The son, Benjamin, was
baptized into the Church of England at the age of thirteen,
educated among his father's books and in private schools, and at
seventeen articled to a firm of London solicitors. Instead of
practicing law the young clerk practiced authorship so cleverly
as to make a sensation in his twenty-first year with a novel
"Vivian Grey" (1826), the first of eleven ("Young Duke," 1831;
"Contarini Fleming," 1832; "Alroy," 1833; "Henrietta Temple,"

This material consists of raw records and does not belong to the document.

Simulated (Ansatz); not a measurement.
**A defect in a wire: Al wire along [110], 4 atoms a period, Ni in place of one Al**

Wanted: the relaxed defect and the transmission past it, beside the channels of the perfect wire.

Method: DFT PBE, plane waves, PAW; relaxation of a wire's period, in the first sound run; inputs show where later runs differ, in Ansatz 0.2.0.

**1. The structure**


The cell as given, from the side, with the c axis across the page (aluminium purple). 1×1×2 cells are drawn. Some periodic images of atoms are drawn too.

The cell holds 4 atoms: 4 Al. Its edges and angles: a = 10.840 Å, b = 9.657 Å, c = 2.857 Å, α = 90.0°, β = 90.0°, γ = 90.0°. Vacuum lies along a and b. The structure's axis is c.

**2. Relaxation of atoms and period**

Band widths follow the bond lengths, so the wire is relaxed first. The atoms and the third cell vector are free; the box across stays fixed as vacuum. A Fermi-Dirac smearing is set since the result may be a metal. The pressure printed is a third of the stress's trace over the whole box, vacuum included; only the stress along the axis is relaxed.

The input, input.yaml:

1836; "Venetia," 1837; "Coningsby," 1844; "Sybil," 1845;
"Tancred," 1847; "Lothair," 1870; "Endymion," 1880), besides
several long poems, burlesques, and political pamphlets, and "The
Life of Lord George Bentinck." "Vivian Grey" was very smartly
done, and fashionable London was captivated by its clever satire
and witty dialogue. On the profits of his earlier books he
traveled extensively in Europe and the Levant, where his Oriental
imagination was strongly stimulated. Before he was thirty he had
won his way into the most exclusive circles of London society,
the vogue of his novels and the brilliancy of his conversational
powers commending him to the "smart set" of the metropolis. His
determination "to be somebody" in spite of the disadvantages of
blood, birth, and lack of money led him to ridiculous
affectations--yet, however ridiculed at the time, they served his
turn, and brought him the notice that he craved.